There Are Many Kinds of Loss, and Many Ways to Measure Grief
The workshop was called “Dealing With Loss.” My husband had died a couple of months before, and I was eager to find some way to ease the weight that seemed to fill my chest, a weight so constant, so heavy, that I believed it to be palpable. I presumed that everyone in the group would be grieving.
To my surprise, only two others of those gathered in the semi-circle had come to talk of death.
“I’ve recently retired,” an elderly man sitting next to me said. “All my life I’ve been productive; I’ve felt like a contributing member of society. Now I’ve lost my status. No one seeks my advice or seems to care about my opinions anymore. When I was working, what I said was important; now it seems that my expertise has taken on a different caliber.”
“And I’m having problems with the loss of some of my freedom,” the man’s wife said. “I’m happy Chad’s finally getting to relax, but my own routine has been disrupted. He thinks I should always be available, but the things I like to do are going begging.”
A small, spry woman with a ready grin and twinkling eyes sat beyond the retiree. “I’m 84 and gradually losing my eyesight,” she told us. “I’m trying to prepare myself for the time when I won’t be able to see at all by learning where things are in my apartment. I’ve always been an avid reader; I’m wondering what I’ll ever do with my time.

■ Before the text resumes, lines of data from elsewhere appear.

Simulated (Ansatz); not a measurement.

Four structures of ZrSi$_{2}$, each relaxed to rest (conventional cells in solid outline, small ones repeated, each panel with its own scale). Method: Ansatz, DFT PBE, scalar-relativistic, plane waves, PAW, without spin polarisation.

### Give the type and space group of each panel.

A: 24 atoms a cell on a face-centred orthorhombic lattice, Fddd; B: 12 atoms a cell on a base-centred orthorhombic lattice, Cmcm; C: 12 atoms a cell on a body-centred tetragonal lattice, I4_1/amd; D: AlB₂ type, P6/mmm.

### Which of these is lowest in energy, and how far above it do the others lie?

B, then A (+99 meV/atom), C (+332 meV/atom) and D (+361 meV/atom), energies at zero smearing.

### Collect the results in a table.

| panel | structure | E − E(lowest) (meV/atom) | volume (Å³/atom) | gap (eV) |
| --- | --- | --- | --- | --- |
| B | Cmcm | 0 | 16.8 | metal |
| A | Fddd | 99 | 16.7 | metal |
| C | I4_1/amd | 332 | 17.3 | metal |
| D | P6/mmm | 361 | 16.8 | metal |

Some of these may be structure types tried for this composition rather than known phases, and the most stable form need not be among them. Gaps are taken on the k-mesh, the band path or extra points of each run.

“Oh, I think I’ll be able to manage--I won’t have a choice, will I?” She smiled wryly. “But what I can’t figure out is my husband’s attitude. He’s always been kind and caring. Now when I ask him to get me a certain can of food from the pantry because I can’t read the label, he gets angry and says I should get it myself. He insists I can see it.”
The group discussed the woman’s dilemma and decided that her husband was dealing with a loss of his own--the loss of a wife who could see--and didn’t know how to cope. He was, we offered, not recognizing his anger and was misdirecting his feelings at her.
The psychotherapist leading the group related that he was trying to adjust to a painful divorce. “It’s difficult to have your mate die,” he said, “but then you don’t have the bitterness, the rejection that one has after a divorce. You have memories of good times and can cherish and savor them. My memories are tarnished and cause even more pain.”
I came away from the discussion with new realizations. The pain of my grief wasn’t lessened, but I had become aware that there are many kinds of loss.
Since that memorable afternoon I have discovered others. Friends who have had mastectomies or who have had to lose other parts of the body have talked of the trauma of feeling less than whole. Others have experienced the loss of youth in the aging process, the loss of hearing, of mobility following a stroke.
Never having had trouble becoming pregnant when I was a young wife, I had been unaware of the pain involved in not being able to conceive a child. Participants on a television talk show one afternoon were childless couples who had been through all kinds of tests and protocols in order to conceive but were unable to do so. This was the loss of something that had never existed. I won’t forget the pain in the faces of the young people as they spoke of their grief and frustration.
Miscarriage is another kind of loss. The couple have known the joy of procreation only to lose the child before getting to see or hold it.
Each of us may think our own loss is the greatest, but who can evaluate pain? Perhaps if we could all put our troubles together and select our own burdens, we would, as the old tale predicts, take back our own grief.